By Parliamentary Opposition Leader, DAP Secretary-General and Member of Parliamentary for Petaling, Lim Kit Siang, on Saturday, 18th August 1979:
DAP calls on Government to freeze the new cement price increase for one month and to hold public inquiry for the Ministry of Trade and the cement manufacturers to justify the huge cement price increase which would have the immediate impact on introducing a $100 million inflationary increase in country.
The 60% increase in the price of cement throughout Peninsular Malaysia approved by the Ministry of Trade and Industry would cost the people over $100 million in added burden and inflation, without taking into account the chain effects of price increase in houses, rentals and other services.
Before the price increase to $ 8.20 a bag, the delivered-to-site price in the West Coast varies from $5.50 a bag to $6.00. As the West Coast predominate in building activities, calculating on the basics of an increase of $2.20 a bag and on the 1978 consumption figures of 2.2 million metric tons ( 20 bags to a metric ton ) , we get the increased consumer burden of 2.2 x 20 x $2.20 = $ 97 million.
The only people who could be happy with this new Ministry of Trade and Industry increase are the three large cement manufacturers, Tasek Cement Berhad, Associated Pan Malaysia Sdn. Bhd. (APMC) and Cement Industries of Malaysian Bhd. (CIMA), who though asked for a new ex-factory price of $ 12 a bag, must have never expected in their wildest dreams that they would get a walloping 60% increase from the Ministry of Trade and Industry.

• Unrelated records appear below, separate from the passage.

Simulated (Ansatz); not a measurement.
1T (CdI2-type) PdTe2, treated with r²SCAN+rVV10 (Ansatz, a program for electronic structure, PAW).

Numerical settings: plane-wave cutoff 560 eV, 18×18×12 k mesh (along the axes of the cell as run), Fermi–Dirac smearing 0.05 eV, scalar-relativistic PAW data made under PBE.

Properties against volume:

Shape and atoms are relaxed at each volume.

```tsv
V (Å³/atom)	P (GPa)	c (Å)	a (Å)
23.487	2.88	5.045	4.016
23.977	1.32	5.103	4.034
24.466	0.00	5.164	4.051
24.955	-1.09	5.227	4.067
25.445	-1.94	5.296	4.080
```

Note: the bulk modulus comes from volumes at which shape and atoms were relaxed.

This is Robin Hood in reserve, where a few cement tycoons are going to make a hundred million a year at the expenses of the ordinary people! It will also push up horse prices, rents, starting off another serious round of inflation in the country.
The steep increase in the cement price cannot be justifiable under any circumstances, especially as we take into account the following factors:
1. Before the price increase, the highest retail price in the East Coast is $7.80 a bag, and there could be no justification for a general price increase to $8.20 a bag.
2. The price of imported cement will be in the region of $7.25 and there is no reason why locally-manufactured cement after enjoying so many years of pioneer status and tax benefits, should be so inefficient. The price increase to $8.20 per bag tantamount to the ordinary Malaysians paying for the inefficiency of the cement plants in the country, of the many being soaked by a few.
3. According to Datuk Seri Dr. Mahathir, the local cement manufacturers produced 2.37 million metric tons, last year, while local consumption stood at 2.2 million metric tons. There was therefore no shortage of production, and whether shortage which afflicted the country in cements manufacturers to jack up prices.
4. The cement manufacturers had been reporting big profits from their operations, and this new price increase will bring to the cement manufacturers an even greater windfall of profits at the public’s expense.
5. Although the Ministry of Trade and Industry announced that the new price of $ 8.20 a bag is the ceiling retail price, from past experiences, this $ 8.20 a bag will becoming the standard minimum price throughout the country, leading to subsequent difficulties in getting cement supplies in the East Coast as it is more profitable to sell in West Coast than in the East Coast at the same price.
I am very shocked by the manner in which the Ministry of Trade and Industry had approved the new cement price increases, without taking into consideration the interests of all interested parties, and in particular, the consumers.
The Ministry of Trade and Industry should cause to behave as if it is the ‘know all’ as to what is the right price for a particular commodity, without having to justify to the public its actions.
The cement price increase has already led housing developers to warn that there would be a steep increase in price of houses. Although the Deputy Prime Minister, Dr. Mahathir Mohamed, warned that firm action would be taken against housing developers who make unreasonable price increases on the ground of cement price increase, the public are rather skeptical as to what the government could really do, apart from making fierce statements and warnings. A case in point is the price of imported fruits, where no amount of Ministerial statements and speeches had succeeded in bringing down the prices of apples, oranges, grapes within the reach of ordinary consumers despite the reduction in the import duties.
From past record, the Government would be completely powerless to stop a general rise in price of houses over and beyond the cement price increase.
As the Government has failed to take into account the many implications and consequences of the steep cement price increase, I call on Dr. Mahathir to order a freeze in the new cement price increase for one month, and to hold a public inquiry for the Trade and Industry Ministry and the cement manufacturers to justify the huge price jump immediately costing the people $100 million, fuelling another round of inflation. At the public hearing, the builders, contractors and other interested parties, like consumers organisations, could make their views and interests heard, so that a public case could be made out for the cement price increase at so steep a rate. If the cement manufacturers could not made out its case in public, accompanied by its profitability figures, then the cement price increase should be reduced.
This public hearing should of course be headed by a independent and respected chairman or Commissioner, who has no departmental or vested interests to serve. This public inquiry may also serve as a precedent for the establishment of a Prices Commission in the country to consider the justifiability or otherwise of price increases.